The House yesterday opened debate on a Democrat-drafted budget for next year that has been denounced as "totally unacceptable" by President Reagan but described by House Speaker Thomas P. (Tip) O'Neill Jr. (D-Mass.) as likely to pass on a close vote.

O'Neill and other Democratic leaders acknowledged dissatisfaction among members over both defense and domestic spending levels in the nearly $1 trillion budget proposal and attempted to fend colleagues off with a variety of reassurances, including suggestions of more spending for defense after negotiations on a compromise with the Senate.

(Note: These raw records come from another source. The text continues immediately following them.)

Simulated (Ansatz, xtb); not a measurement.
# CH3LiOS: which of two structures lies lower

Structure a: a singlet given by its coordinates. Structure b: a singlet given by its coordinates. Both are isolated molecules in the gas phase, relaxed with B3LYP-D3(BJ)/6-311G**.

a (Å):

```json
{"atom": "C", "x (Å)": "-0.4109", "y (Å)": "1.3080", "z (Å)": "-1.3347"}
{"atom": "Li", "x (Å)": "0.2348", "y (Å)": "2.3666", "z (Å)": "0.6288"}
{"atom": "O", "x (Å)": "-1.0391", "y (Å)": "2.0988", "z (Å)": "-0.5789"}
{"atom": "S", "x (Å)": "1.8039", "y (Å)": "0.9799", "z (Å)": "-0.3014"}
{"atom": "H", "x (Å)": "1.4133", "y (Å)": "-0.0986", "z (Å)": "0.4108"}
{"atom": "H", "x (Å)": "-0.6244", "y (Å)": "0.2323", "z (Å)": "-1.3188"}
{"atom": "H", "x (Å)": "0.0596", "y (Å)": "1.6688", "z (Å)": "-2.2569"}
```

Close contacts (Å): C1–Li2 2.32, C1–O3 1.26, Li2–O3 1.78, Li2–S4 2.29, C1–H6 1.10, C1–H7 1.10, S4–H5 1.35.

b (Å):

"This is just the early stage," O'Neill said in reference to the $285 billion allocation for defense in the Democrat-drafted plan, $35 billion less than Reagan proposed and $16 billion less than the Senate approved in its version of the budget last month.

Some key Democrats also have been concerned that the Senate and House Democratic plans underestimated actual outlays for defense in the budget, which could put a squeeze on funds for military readiness efforts. But a major revolt apparently was averted by assurances that the problem will be addressed in House-Senate negotiations over a final budget compromise.

Moreover, Reagan's case for a major increase in defense expenditures has been undercut by a budget alternative prepared by House Republicans, who are proposing $293 billion for defense, even less than the Senate allocated. The Republicans agreed yesterday to press for a vote today on their plan as a substitute for the Democratic draft, even while conceding it has little, if any, chance to pass.

There were also grumbles, especially among appropriations committee members, about proposed ceilings for domestic spending, which would be frozen or cut except for some "high-priority" social welfare programs.

Reflecting concern over complaints about individual program cutbacks, House Budget Committee Chairman William H. Gray III (D-Pa.) urged "those voices to look at the whole forest, not just the one tree that grows in their garden" and described the Democratic budget as "the best medium for an America that is getting terribly sick of red ink."

Republicans criticized the Democratic plan, approved by the budget committee on a largely partisan vote last week, on its handling of defense and taxes. Rep. G. William Whitehurst (R-Va.) complained that aircraft would be grounded, ship overhauls canceled and training and supplies cut under the plan. Rep. Delbert L. Latta (R-Ohio), ranking Republican on the Budget Committee, attacked the proposed tax increases of $7 billion more than Reagan wants, saying Americans want deficits reduced by cutting spending, not raising taxes.